Oh man, this is how I love it!!

I believe we are the sum total of all that has gone before us— the experiences and the food traditions that have been entrusted into our care after the parents and grandparents are no longer with us in body,  but in spirit.

Specifically, I believe my life has been inexorably influenced by all those who have gone before me whether they were from Virginia, Kentucky, the Carolinas, Mississippi, Arkansas or Texas.  All that somehow culminated in me whether it be my mannerisms, manner of speech or…my food preferences.

To me, nuthin’ in the world reminds me of the comforts of “home” more than the smell of freshly baked cornbread, southern style, and when I get a yearning to “taste my “childhood”, I make cornbread by Mom’s recipe.

Matter of fact, I did just that very thing today!

Making her recipe follows two cardinal rules for truly Southern cornbread — there’s no sugar in the recipe and it must be baked in a pre-heated cast iron skillet so the top is lightly browned, the insides are soft as a baby’s bottom and there’s a nice crust on the bottom.

That bottom crust is the secret since it lends texture like none other and is attainable only by putting oil or, in the old days, bacon grease into the skillet and pre-heating it in the hot oven before adding the prepared batter.  It really sizzles when the batter hits that hot oil and a wonderful crust forms almost immediately.

The cast iron skillet I use was passed down to me from my grandmother’s sister-in-law, my great Aunt Lola.  It is over 80 years old but cooks like a king!

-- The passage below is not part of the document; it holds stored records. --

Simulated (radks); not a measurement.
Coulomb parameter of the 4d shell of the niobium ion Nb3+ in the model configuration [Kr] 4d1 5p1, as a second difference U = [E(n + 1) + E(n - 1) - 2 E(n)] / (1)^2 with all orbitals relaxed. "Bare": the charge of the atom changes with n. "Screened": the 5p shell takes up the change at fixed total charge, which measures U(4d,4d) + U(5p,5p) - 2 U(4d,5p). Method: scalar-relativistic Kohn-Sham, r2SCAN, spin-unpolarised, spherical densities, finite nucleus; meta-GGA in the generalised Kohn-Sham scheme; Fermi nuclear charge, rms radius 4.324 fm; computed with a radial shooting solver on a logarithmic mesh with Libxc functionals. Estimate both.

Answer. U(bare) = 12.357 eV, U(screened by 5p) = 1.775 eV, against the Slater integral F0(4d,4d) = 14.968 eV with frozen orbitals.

“Real”Southern cornbread bears little resemblance to the sweet corn muffins enjoyed by many since it is intended to be savory rather than sweet.

I believe cornbread is one of the most versatile forms of bread imaginable.

It can be served with a big pot of pinto or kidney beans that have been slowly cooked with a ham bone, hog jowl, sow belly or a piece of fat back to give it that unmistakable aroma and flavor that I remember from childhood on a cold wintry day. Or, it is equally delicious with a steaming bowl of beef stew with cubed beef, chopped carrots, diced onion and diced tomatoes like my mother used to make for me when I came home on Christmas vacation for a visit.

My Dad and his mother used an old-time term to describe great food— it’s Larapin!  You never heard of it?? Well, look it up on the internet!  It’s a term from the “old South” meaning scrumptious!!!

Cornbread is equally tasty with a bowl of domesticated (garden grown) or “wild greens”such as Poke or Lambsquarter in the springtime and the cornbread is generally used as a vehicle to soak up some of that wonderfully tasty “pot likker”, also referred to as broth. Together they give a flavor that is much bigger and better than the sum total of their separate parts—somehow they are miraculously “synergistic” to use a modern term.

Every springtime I hunt (forage) for poke  greens & lambsquarter right here in Pennsylvania just as we did when I was a kid in Oklahoma almost 70 years ago.

On the other end of the spectrum of taste, my grandpa Davis always liked his warm cornbread after a meal as dessert with Blackstrap molasses or pancake syrup poured over it and that’s still one of my all-time favorites. Matter of fact, I enjoyed some today!!

That brought back such memories & it was, indeed, larapin!!

In fact,…untold numbers of ”country folks”,  including my dear mother and older members of the family,  used to eat a simple supper comprised of nothing more than their beloved cornbread crumbled into a glass of “sweet milk” or buttermilk and accompanied by a few “green onions” (known as scallions to northern folks)  from the garden.

For the uninitiated, “sweet milk” is the term country folks used to refer to whole milk as opposed to “skim milk” or “buttermilk”– the left-overs from making butter.

When I was a kid some folks called separated or skim milk “Blue John”.

Separated milk was processed in a DeLaval Centrifugal Separator that sat in the back room of grandad’s farm house on the Porter place in Western Oklahoma and it was operated by a crank handle which turned the big bowl centrifuge on top.

Cow’s milk was poured into the bowl, the handle was quickly turned to spin the big “bowl” on top and it separated the cream from the skim milk.  The cream was poured over the morning’s oatmeal or churned by hand into butter and then used on top of our “cathead” sized biscuits or cornbread.

I still remember operating the separator and also turning grandma’s Daisey Churn handle to make a “blob” of butter which she then put into a wooden mold that compressed it and left the imprint of a pretty flower on top.  It came out a pretty block of country butter with a “flower” on top!

Our butter wouldn’t spoil at room temperature like today’s modern “butter” which MUST  be refrigerated.  Ours WAS organic & natural and wouldn’t spoil!

Cornbread will always be a part of my food tradition as long as there is warmth in my body and breath in my nostrils.